Issaquah-Fall City Road improvements were promised to the Klahanie area residents if they voted to annex to Sammamish. At the time, in 2014, City officials estimated the cost of this project would be about $23 million. The latest estimate is $32 million and this may rise. Do you support the current proposed design of the project, and how do you believe the City should pay for it?
First and foremost, if we are going to be spending millions of taxpayer dollars for road improvement projects, we need people involved that understand contracting law. We need to have stiff escalating penalties for overruns and increasing costs. We need city officials that can provide actual estimates that run true to the cost of a project. With my legal background, I know how to write contracts, read the contracts, and will hold people accountable. There is no reason why our citizens should be responsible for poor planning and astronomical increase in costs for any of our projects.
Sahalee Way became a highly controversial project, both in design and in cost. Initially it was promised that it would relieve congestion. However, the City’s contract traffic engineer stated it will not because Sahalee Way empties onto SR202. As a result, any improvements will be principally for safety, such as stop lights, turning lanes, bike lanes and a sidewalk on one side of the street. The project is estimated to cost $15 million-$16 million. Do you believe there is sufficient return on investment to support this cost, or do you believe the design should be modified to reduce the cost?
We need to prioritize our finite amount of financial resources. Improving our traffic congestion and thus quality of life here in Sammamish should be our focus. Let’s prioritize the projects that have been shown to ease our congestion, then turn our focus on other projects that our community desires. Just as when we look to our own household finances to determine what home improvement projects we can and need to pay for, we need to apply the same concept to our city finances. It’s good policy to reassess the project design once we have discovered that our primary goal will no longer be achieved—in this case, relieving traffic congestion.
What is your understanding of Concurrency and Level of Service?
Concurrency and level of service go hand-in-hand. The City has a legal obligation “to adopt and enforce ordinances” banning the approval of development if that development causes our level of service to decline below the standards adopted by the City of Sammamish. The only way around this, is if transportation improvements are in place at the time of development or there is a financial commitment to complete necessary improvements within six years to accommodate the impact—like increasing public transportation. The city may not issue a development permit unless a concurrency test is completed and certificate of concurrency is issued.
What data are you using to inform your positions on traffic management?

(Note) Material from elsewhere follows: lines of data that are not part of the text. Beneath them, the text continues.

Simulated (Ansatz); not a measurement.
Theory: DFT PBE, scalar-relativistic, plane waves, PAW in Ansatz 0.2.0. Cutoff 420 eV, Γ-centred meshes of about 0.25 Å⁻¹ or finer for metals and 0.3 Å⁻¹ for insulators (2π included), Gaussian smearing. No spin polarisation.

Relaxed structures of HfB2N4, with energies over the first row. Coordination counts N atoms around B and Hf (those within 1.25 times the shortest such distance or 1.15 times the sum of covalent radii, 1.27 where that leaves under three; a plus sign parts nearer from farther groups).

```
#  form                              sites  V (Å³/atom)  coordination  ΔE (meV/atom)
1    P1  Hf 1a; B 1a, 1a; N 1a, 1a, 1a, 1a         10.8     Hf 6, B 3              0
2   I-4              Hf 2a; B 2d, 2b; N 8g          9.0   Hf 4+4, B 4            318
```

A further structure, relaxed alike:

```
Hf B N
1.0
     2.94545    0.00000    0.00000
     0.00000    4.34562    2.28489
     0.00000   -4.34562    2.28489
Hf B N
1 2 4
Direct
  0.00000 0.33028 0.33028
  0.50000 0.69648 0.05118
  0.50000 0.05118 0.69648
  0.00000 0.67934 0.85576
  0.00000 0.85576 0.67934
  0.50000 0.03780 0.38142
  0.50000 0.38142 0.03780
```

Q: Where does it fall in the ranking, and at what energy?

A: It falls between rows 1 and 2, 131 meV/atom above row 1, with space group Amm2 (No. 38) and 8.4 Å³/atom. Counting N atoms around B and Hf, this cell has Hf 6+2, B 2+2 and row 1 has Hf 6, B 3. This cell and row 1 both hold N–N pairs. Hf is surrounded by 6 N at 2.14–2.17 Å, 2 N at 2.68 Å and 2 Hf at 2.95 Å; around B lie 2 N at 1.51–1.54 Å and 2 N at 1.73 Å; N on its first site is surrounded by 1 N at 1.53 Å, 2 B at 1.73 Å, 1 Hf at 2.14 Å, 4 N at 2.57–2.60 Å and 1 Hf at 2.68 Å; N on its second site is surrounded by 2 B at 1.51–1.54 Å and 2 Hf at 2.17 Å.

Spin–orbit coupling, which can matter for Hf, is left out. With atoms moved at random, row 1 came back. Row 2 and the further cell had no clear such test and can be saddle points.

I’ve extensively looked at the TIP, TMP, the GMA, even Miki Mullor’s analysis, our municipal code, and attended city council meetings on the topic. My personal experiences and those of friends and families at various points of the day—not just rush hour, as well as the experiences of other residents whose daily activities are dictated by traffic, have shaped my opinion on what needs to be done for traffic management in Sammamish. We need to be cautious of relying heavily on statistics that can easily be manipulated to achieve a particular result. We need to focus on the reality of our citizens and how their lives are impacted daily by traffic.
Certain members of the current City Council occasionally suggest assuming the two water and sewer districts into the City, so that the City government has control over all operations of the districts; all assets; all revenue (and liabilities); and the ability to set rates.
Do you support or oppose assuming control of the Northeast Sammamish Water and Sewer District? Please state your reasons for your position.
I believe the city needs to undertake a new comprehensive feasibility study on this issue. We still do not have a definitive analysis of the potential impact on water quality and taste or whether it would require Northeast Sammamish Water to begin chlorinating its water.
Do you support or oppose assuming control of the Sammamish Plateau Water and sewer district? Please state your reasons for your position.
Again, we need an updated, comprehensive feasibility study before making any decisions. We must also reach out for citizen input in this District as the outcome can have significant economic consequences for both the District and the City of Sammamish.
Please state your understanding of the Tamarack storm water management issues.
The lack of adequate drainage facilities despite new development, the force and volume and even flow of storm water does not allow for the water to penetrate into the ground but rather gets washed over the roads. In turn, since there are no catch basins, the sediment and fine silts are being carried into Lake Sammamish and potentially trapping kokanee fry and salmon eggs. One of the main issues is whether or not public funding should be used toward the maintenance of private roads in Tamarack or installation of storm water facilities.
Please state how you would resolve the issues and who should pay for them.
We need to look at the Public/Private Stormwater Management Responsibilities the Council adopted in order to determine the responsibilities of the city and what can be done to fix the problem. There have been several ideas suggested that would be low-cost solutions that could have considerable impact on the storm water problem, including the digging of ditches that can help to alleviate the culverts that are backing up. Both the Surface Water Capital Improvement Program and the Surface Water Management Fund should be looked at for funding purposes.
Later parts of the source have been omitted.